In the past 30 years, microfinance loans have brought banking to more than half a billion people, and that number is growing even more rapidly today. Startups, nonprofits, big companies—they’re all jumping on the opportunity to alleviate poverty throughout the world with microfinancing. Here are 10 things you should know about microfinance, because of the significant impacts it’s having on startups and entrepreneurs around the globe.

1. Microfinancing was pioneered by Muhammad Yunus in Bangladesh

“We have to get out of this mindset that the rich will do the business and the poor will have the charity.” —Muhammad Yunus

In 1974, Yunus founded the Grameen Bank in Bangladesh and pioneered microfinance and microcredit in order to promote self-sustaining social business. The Grameen Bank began by giving loans to poor Bangladeshi women to fund their small businesses. The bank extends its loans at a maximum interest rate of 20 percent, and Yunus advocates that it should never be much higher than that. Yunus won the Nobel Peace Prize in 2006 for his global impact and work to improve economic development through microfinancing and has since been a major proponent and leader of eradicating poverty through social business.

2. Kiva is the most well-known microfinancing organization

The San Francisco-based nonprofit has provided loans to low-income entrepreneurs in more than 70 countries since 2005. Microfinance institutions, businesses, schools, and nonprofits—what the agency calls “field partners”—post qualified local entrepreneurs on the site, with personal stories about what they want to fund and use their own interest rates, which average 35 percent. Kiva Zip enables lenders to make direct loans to entrepreneurs in Kenya and the U.S. through PayPal.

More than 600,000 loans have been made through Kiva, totaling almost $500 million with a 99 percent payback rate. More than 80 percent of those loans were made to women.

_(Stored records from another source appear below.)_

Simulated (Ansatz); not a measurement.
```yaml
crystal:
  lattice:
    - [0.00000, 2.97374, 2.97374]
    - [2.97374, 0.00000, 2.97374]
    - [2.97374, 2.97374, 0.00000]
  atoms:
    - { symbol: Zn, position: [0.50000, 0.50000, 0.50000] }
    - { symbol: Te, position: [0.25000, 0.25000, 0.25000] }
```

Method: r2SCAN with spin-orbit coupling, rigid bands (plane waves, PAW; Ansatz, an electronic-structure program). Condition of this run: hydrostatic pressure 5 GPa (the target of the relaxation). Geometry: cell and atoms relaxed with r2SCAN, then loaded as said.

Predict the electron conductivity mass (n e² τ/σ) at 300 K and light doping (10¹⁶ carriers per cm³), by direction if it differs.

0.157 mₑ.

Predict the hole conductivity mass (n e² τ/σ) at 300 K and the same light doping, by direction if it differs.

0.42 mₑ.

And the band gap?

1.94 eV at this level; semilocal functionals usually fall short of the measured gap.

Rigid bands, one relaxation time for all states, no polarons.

3. Microfinance interest rates vary widely around the world

The average global microfinance interest rate in 2008 was about 35 percent, according to research by CGAP. More recently, several organizations and websites have quoted it closer to 37 percent. Data shows Mexico recently reported rates as high as 74 percent, and many other countries pay close to that as well. High rates have been criticized since the early microfinance movement in the 70s.

Why are they so high? The institutions’ administrative and transaction costs for many small loans is much more than if a bank offered one large loan sum. Transportation costs for loan officers are also factored in. Borrowers pay these rates because it’s the only way to receive money and they are still much cheaper than moneylenders and banks. However, that doesn’t mean that the high rates are unavoidable. Microfinance institutions have come under much scrutiny recently because of the high rates. One answer is legislative rate caps, which many countries are starting to introduce—including 17 countriess in Sub-Saharan Africa.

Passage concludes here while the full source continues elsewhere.